More and more Internet API providers are offering JSON as a data-format option. JSON made a name for itself in the Ajax (Asynchronous JavaScript and XML) web-programming community. Ajax technology enables web pages to update dynamically by refreshing data in selected pockets rather the entire page. Because less data is transferred—and, more important, because much less data is parsed and drawn to the browser window—an Ajax-enabled application can provide a much better user experience than a traditional web application. In fact, a well-written Ajax application can rival smart- or fat-client applications in user experience.

When an Ajax application exchanges data with a web server, it is often requesting a refresh of some kind of data, but ideally without the formatting. It is generally considered poor practice for a web server to serve up preformatted HTML. Instead, a well-written application should send data content to the browser and apply a Cascading Style Sheets (CSS) file to provide visual effects such as colors and font particulars.

Suppose an application wants to request a contact record for our mythical Mr. Mott. The application has more than one data element to send back to the browser. So how does it get packaged? In the Listing 1 example, you might use a simple request/response structure in XML. This is perfectly adequate; however, it requires that you parse each response from the server, store the data in a structure of some sort (a DOM), and then update the web-page content.

Alternatively, you can simply get some JavaScript back from the server and work directly with it. Here is a sample response from a hypothetical application responding to a query (http:// “lastname”:”Mott’s”,”age”:”99″}]
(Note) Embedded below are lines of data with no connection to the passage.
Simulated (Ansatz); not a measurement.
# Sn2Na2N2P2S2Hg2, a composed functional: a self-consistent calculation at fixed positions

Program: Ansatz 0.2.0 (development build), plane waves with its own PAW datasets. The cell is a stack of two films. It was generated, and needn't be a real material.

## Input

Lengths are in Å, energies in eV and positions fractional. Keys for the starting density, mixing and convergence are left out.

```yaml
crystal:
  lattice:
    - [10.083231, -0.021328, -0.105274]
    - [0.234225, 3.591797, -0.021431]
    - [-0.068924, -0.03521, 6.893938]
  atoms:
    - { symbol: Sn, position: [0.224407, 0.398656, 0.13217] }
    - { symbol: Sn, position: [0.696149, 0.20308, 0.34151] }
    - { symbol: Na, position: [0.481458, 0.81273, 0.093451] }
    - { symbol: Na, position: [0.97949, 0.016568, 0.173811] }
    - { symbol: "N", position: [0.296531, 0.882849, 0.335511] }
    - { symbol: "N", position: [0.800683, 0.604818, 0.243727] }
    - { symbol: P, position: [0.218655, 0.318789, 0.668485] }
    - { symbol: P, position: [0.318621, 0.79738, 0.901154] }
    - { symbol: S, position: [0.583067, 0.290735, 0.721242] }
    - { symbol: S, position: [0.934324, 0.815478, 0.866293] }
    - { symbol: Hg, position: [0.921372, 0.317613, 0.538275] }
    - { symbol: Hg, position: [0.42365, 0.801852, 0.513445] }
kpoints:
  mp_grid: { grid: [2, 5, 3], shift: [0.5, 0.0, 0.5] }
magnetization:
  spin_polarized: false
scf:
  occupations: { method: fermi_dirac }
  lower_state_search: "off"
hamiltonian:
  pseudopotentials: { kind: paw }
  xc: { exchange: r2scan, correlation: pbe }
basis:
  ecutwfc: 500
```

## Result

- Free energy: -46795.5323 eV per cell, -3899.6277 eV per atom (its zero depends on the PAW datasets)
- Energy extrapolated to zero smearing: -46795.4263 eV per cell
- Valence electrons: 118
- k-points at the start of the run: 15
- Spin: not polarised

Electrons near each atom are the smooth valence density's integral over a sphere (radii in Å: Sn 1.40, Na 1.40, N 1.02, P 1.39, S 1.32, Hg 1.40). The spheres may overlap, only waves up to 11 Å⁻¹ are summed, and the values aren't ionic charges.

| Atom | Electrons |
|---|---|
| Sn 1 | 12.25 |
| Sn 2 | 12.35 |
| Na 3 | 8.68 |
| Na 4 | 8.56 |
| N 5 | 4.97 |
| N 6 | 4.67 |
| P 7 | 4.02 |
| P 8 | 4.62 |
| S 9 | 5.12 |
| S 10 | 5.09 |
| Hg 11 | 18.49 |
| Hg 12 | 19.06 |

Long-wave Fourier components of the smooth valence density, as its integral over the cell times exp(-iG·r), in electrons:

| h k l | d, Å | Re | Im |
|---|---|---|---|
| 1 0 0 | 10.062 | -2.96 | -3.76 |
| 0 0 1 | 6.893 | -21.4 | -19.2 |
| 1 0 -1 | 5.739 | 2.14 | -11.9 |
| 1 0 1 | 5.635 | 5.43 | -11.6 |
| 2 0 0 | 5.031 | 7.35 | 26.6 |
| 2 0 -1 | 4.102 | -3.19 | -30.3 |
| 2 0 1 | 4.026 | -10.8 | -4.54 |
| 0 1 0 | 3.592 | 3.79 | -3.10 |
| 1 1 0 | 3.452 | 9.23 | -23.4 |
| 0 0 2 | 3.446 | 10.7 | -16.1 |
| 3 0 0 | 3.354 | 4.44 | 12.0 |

Whereas XML is known for its verbosity, JSON has a reputation for being somewhat hard to read. JSON objects are constructed in a key:value pair format. The object’s elements are separated by commas, and each object is contained within curly braces {}. An array of objects is contained within square brackets. This is a common approach to transferring a series of rows from a database to an array of objects in which each array element corresponds to a database row, and each property of the object represents a column of data.

Listing 3 shows an example of using this kind of object within an HTML page. For simplicity, the server communications are not included; instead, the JSON data is provided as a string variable named serverresponse.

Listing 3. Using a JSON object within an HTML page

Note that this example uses the JavaScript function named eval() to turn a string into a JavaScript array. JSON libraries are available to provide faster and more secure methods of performing this step. The approach in Listing 3 is not a best practice. I provide it here to give some context to how a JSON object can be used in an Ajax application: The JSON structure is exchanged, parsed, and manipulated by the client code.

In summary, JSON is:

A data-interchange format.
A means to encode JavaScript objects as strings.
Limited to text and numeric values. Binary values are explicitly not permitted. JSON has no CDATA equivalent.
More economical than XML in terms of data size, at the expense of readability.
Increasingly available as an option from API providers such as Twitter.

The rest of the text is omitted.